DVD
Manga Essentials
Vol 2 - Blood, the Last Vampire / Perfect Blue / Urotsukidoji

Starring (voice): Youki Kudoh, Saemi Nakamura, Junko Iwao, Rica Matsumoto and Yasunori Matsumoto
Manga Entertainment
RRP: £19.99
MANG7013
Certificate: 18
Available 02 April 2007


Viewers with an appetite for relentless vampiric bloodletting, Hitchcockian pyschosexual thrills and jaw-droppingly bizarre tentacle sex need look no further for visual satisfaction than Manga Entertainment's second series in the
Manga Essentials collection...

This is the second volume in Manga's Manga Essential series. While the first collection did indeed do what it said on the tin, this second collection is hardly an essential purchase.

Volume 1 had Akira, Ghost in the Shell and Ninja Scroll, while this second collection includes Blood, the Last Vampire, Perfect Blue and Urotsukidoji (Legend of the Overfiend and Legend of the Demon Womb). I think it's fair to say that this volume collects together three very different movies that range from the great (Blood) to the very poor (Urotsukidojo), with Perfect Blue being somewhere in the middle.

Blood (2000) is the most interesting film in the collection - and the only one I'd recommend anyone really should see. It follows the only original vampire left on earth. She is part of a secret organisation whose job it is to rid the world of a new breed of monstrous shape-shifting vampires. While this is a great movie is is sadly only around 40 minutes in length.

Perfect Blue (1999) follows Mima, a pop idol who drops her music career to pursue acting. A soap opera role is offered but Mima's character is less clean cut than desired. Regardless, she agrees. Reality starts to slip away as her pop idol persona appears to her to tell her what a stupid mistake she has made. An Internet site is discovered that describes every intimate detail of Mima's life - but no one could know that much detail. Her friends and associates are threatened (and killed) as Mima descends into a dangerous world of paranoid delusion. She fears for her life and must unravel fact from fiction in order to stay alive.

This movie is billed as Akira meets Basic Instinct... hmm not sure that that's really accurate - and if it were is certainly not the mix that would really drive me to watch it. The twist in the tale has been done a million times before (and better) but this is still quite an engaging movie.

Finally we have two movies on the Urotsukidoji disc. First up is Legend of the Overfiend (1993) followed by Legend of the Demon Womb (1993). I can't comment on the second movie because I just couldn't watch it. I had trouble slogging through the first movie and when I realised the sequel was just more of the same I feared for my sanity and switched it off. It's hardly the kind of movie that you'd show someone to get them hooked on anime movies. Mildly pornographic and more than a little dull mean that I certainly wouldn't put this on my essentials list.

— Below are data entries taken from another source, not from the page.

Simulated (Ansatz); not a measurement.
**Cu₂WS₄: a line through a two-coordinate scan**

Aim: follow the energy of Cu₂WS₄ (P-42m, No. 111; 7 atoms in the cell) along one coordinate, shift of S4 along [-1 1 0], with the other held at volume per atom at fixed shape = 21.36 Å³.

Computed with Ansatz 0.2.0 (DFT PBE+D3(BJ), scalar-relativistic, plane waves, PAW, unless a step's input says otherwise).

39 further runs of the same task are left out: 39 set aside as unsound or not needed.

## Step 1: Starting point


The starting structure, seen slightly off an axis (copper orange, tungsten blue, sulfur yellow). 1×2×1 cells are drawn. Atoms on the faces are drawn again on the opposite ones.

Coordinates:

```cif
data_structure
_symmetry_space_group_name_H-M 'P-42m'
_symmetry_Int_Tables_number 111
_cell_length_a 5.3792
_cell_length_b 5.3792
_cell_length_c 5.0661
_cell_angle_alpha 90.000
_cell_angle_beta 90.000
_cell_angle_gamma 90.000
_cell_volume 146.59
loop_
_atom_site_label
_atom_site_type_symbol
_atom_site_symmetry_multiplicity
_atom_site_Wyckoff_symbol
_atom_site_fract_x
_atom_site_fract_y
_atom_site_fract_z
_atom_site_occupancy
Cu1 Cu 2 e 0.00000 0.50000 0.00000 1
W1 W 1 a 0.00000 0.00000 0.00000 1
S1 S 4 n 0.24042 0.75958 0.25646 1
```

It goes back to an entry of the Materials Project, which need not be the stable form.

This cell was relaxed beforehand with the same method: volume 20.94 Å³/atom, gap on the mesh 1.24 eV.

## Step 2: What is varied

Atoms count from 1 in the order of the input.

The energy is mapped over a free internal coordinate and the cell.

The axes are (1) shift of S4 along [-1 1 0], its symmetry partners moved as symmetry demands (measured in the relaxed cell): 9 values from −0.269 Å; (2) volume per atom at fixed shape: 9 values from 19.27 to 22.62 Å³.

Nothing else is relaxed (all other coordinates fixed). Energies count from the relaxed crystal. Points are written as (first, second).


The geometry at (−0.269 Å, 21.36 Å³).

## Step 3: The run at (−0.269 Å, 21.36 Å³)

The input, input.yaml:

There were plenty of extra content on the discs we got for review, but as the discs we received seemed to have been the original single disc editions I'm not sure how many of them will be on this new collection. It's unclear whether this box set is simply these three releases repackaged in a cardboard slipcase or whether Manga Entertainment has simply issued this collection with stripped down discs with no extras on them.

On the whole, £20 for this collection is not bad value for money - just give Urotsukido to someone you don't like very much and you have yourself two interesting movies.